Q&A talks with Brian Portnoy, a recognized expert on behavioral finance and alternative investments and the author of the recently-published book “The Investor’s Paradox: The Power of Simplicity in a World of Overwhelming Choice.” He was recently hired by Hartford’s Virtus Investment Partners as vice president and director of investment education.
Q: What is behavioral finance? Explain what it hopes to accomplish and how it helps individual investors not make irrational decisions.
A: Behavioral finance applies the basic insights of psychology to investing. Rather than assume all people are “rational,” it starts with the premise that individuals are hard-wired with cognitive and emotional biases that make the investing game hard to win. One of the most profound insights in recent years is the so-called “behavior gap,” which demonstrates that what a fund returns and what an investor earns can be quite different.
Take the Vanguard S&P 500 Index Fund. Over the past 15 years through the end of 2014, the fund’s annualized return was 4.1 percent. But taking into account when investors contributed to or withdrew money from the fund, the average “investor return” was just 1.3 percent.
Investors earned less than half of the index’s returns. Because we tend to buy high and sell low, which is directly a function of our emotions overriding good decision making, investors tend to underperform their own investments. It’s a troubling phenomenon. Studying behavioral finance can help us address some of these decision-making shortcomings.
Q: Your book, you say, provides simple, time-tested approaches for advisors, institutions, and individuals to evaluate countless investment options and navigate volatile markets. How does that jibe with your experience as an expert in alternative investments?

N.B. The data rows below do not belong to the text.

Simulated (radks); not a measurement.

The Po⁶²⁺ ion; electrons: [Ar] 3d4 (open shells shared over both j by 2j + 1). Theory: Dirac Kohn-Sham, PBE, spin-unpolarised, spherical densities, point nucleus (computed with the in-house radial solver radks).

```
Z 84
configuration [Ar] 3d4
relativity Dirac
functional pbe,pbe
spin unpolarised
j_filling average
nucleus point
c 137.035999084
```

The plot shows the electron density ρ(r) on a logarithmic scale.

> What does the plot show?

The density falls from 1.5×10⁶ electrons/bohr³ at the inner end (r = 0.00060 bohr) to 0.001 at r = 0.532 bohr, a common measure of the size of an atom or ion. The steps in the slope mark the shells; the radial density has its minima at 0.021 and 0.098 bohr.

A: I’ve been very fortunate in my career to do research on the entire spectrum of fund investments, ranging from relatively straightforward index funds to highly complex strategies. One thing that experience has taught me is that there are ways to find simplicity in a world of overwhelming choice.
One way to do that is to ask just a handful of straightforward questions about any investment: Is the manager trustworthy? What risks does he or she take, and is she skillful at doing so? And how might their strategy fit into my own portfolio, if at all?
With those questions, you can cut quickly to the merits of any individual choice, even when dealing with the more complex. Getting sucked into the intricate details is a sure way to lose the forest for the trees.
Q: The book also addresses the false dichotomy between “traditional” and “alternative” investments. What is that dichotomy and how should investors address it?
A: The human mind is wired to put everything we see in categories, often with artificially stark boundaries between them. The investment world, for example, tends to distinguish between “simple” mutual funds and “complex” hedge funds. But being practical, those two buckets obscure more than they reveal.
Instead, it’s more productive to think about a spectrum of managers based on the constraints that bind their portfolios. Some portfolios are designed to give narrow exposure to a particular market with little wiggle room. Others have free reign to go anywhere. No point on the spectrum is either good or bad in theory. It’s all about what’s right for your own portfolio.
Q: One endorsement of your book describes it as a great text on picking fund managers. What is the best way to pick a fund manager?
A: Sound investing starts by looking in the mirror and asking: What am I trying to achieve? Any investment decisions that are made independent of a well-articulated long-term financial plan (which includes both a budget and a sense of long-term liabilities) are unlikely to prove fruitful.
I strongly advise investors not to try to “beat the market” because, at the end of the day, that is a game that is not tied to your goals.
Thus good fund managers are those that have a good chance at helping your overall portfolio meet your financial objectives — no more, no less. Investing actually is supposed to be kind of boring. If you find it exciting, you’re probably taking too much risk.
Q: Your job title includes director of investment education. Is this a new trend in your field? How has investor education been handled in the past in a general sense? And how is it changing going forward?
A: My philosophy on investing boils down to just this: Well managed expectations produce investment success. That relates to any individual choice you make, as well as your portfolio overall. Having realistic aspirations for one’s finances is critical, because when outcomes don’t meet expectations it’s very disappointing.
The rub is that managing expectations in this field is quite difficult due precisely to the behavioral quirks mentioned above. There has always been some level of investor education in the industry, centering around a few key ideas like diversification.
That’s good, but given both the powerful insights of behavioral finance and the overwhelming complexity of investors’ current choice set, the opportunity for insightful expectations management is enormous. And that’s what I’ll be working on.